The Stand



Bloody hell. Of all the reviewing jobs in all the world, I get stuck reviewing the newly established Stand Society’s comedy night. Amateur student comedy. I am not good with second hand embarrassment at the best of times, but this amounts to a cruel and unusual punishment. Who have I wronged to deserve this? On arrival, the place is deserted. There’s no hiding. I am going to have to endure two hours of amateur comedy directed solely at me. This is a bad dream. Drink. I need a drink. That’s better. Other people are here, anxious and afraid. No one expects this to go well. 

A few more trickle in. That’s good. Maybe I’m about to become best friends with the rest of the audience, eternally bonded through shared adversity. Maybe not. Hold on. It’s really getting busy. The place is heaving. They’re turning people away. People are waving cash at the door trying to get in like this is the last chopper out of Saigon. I wanted a bigger crowd but not this. Some of these comics are first-timers and this is practically an exercise in crowd-control. If this goes wrong, it goes very wrong, very publicly wrong. 

He’s very good. The jokes are coming thick and fast. He likens himself to a gay Harry Potter.

The lights dim. Here we go. Please don’t be shit. Please don’t be shit. The host, Ivo, is warm, funny, and puts everyone at ease. Everyone but me. I fear I have reached a state of anxiety so advanced that I will never truly be at ease ever again. The first act, James Murray, steps up. The tension is palpable. And then suddenly… laughter. He’s good. I’m smiling. He picks up on the tension, and like a seasoned pro reduces it down to nothing. He’s very good. The jokes are coming thick and fast. He likens himself to a gay Harry Potter. One man next to me guffaws with such dynamism he grabs my thigh. Steady on, I think. Soon, almost too soon, James wraps up his set, and the whole mood of the evening has changed – gone is the air of a Victorian crowd gathered grimly to watch a public execution, and in its place comes genuine excitement at what we’re about to see next. 

Gags about everything from crisp packets to Lee Mack are well received.

More great acts follow. Gags about everything from crisp packets to perverts to Lee Mack are well-received. The crowd, already warm, are now being brought to a boil as laughter explodes at a heckler being brought onstage and made to participate in a wild short story. Then comes Ben Bradley. Moments before he goes on I am told he is in fact a one-liner specialist. All the optimism that has blossomed inside me withers, and I feel like I’m back to square one: taut, tense, full of second-hand anxiety. One-liners can be the toughest tricks to pull off even for professionals. Don’t do it, I think. It’s suicide. Ben begins. He starts a little slowly, but two gags land in quick succession and his confidence grows. His lines begin to earn more than the customary appreciative chuckle and start getting outright roars of laughter. By the end of his act I’m applauding. If anything I felt there were moments when he was wasted on a crowd possibly more accustomed to anecdotal comedy – but Ben was killing it, and I need never have worried. 
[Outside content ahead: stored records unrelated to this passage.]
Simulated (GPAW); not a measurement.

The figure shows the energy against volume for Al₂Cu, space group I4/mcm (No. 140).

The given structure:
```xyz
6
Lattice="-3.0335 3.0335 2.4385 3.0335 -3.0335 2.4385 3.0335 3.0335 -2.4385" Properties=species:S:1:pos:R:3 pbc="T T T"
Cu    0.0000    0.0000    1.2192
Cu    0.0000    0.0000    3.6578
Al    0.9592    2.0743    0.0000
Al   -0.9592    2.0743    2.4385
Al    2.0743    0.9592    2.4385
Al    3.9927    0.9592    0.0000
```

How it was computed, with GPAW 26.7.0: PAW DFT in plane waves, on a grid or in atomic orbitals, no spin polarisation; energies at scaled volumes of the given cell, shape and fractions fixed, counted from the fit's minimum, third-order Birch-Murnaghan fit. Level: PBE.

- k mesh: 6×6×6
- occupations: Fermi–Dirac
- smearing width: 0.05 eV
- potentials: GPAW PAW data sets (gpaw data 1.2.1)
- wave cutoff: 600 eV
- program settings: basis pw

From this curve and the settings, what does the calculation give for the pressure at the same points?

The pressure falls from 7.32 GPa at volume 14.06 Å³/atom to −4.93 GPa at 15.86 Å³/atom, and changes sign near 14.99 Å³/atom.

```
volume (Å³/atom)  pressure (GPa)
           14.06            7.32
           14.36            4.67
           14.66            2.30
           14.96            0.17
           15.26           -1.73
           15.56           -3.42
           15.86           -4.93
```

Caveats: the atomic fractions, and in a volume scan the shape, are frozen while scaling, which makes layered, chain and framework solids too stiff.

She is self-deprecating without ever being self-pitying, and confident without ever straying into arrogance.

The second half begins. I’m totally at ease now. Joe delivers a charming set about his university experience, riffing on race and sexuality. He almost has the manner of someone telling stories at a dinner party, so relaxed is his delivery. The laughs come just as easily, particularly for one well-worked line about a mishap ordering a toastie. And then to end the evening, delivers the longest and best set of the night. Her experience performing live comedy is evident as she navigates a sharp routine about growing up with an adopted sibling, school life, and the stereotypes she encounters as a middle class product of a private school. She is self-deprecating without ever being self-pitying, and confident without ever straying into arrogance. It’s a hugely impressive set, pulled off effortlessly. She even finds the time to work in a Nazi joke, likening the newly established Stand Society to Hitler’s SS. Truly there is something for everyone. 

Unlike the SS however, it’s clear that the Stand Society is here to stay. They won me over. I started the night anxious I’d be subjected to a torturous two hours of second hand embarrassment, and I left having experienced a brilliant night of live comedy. If the Stand Society keep delivering nights like these, they will quickly become a staple fixture of the Durham theatre scene. Perhaps more pressingly though, they may first need to find a bigger pub.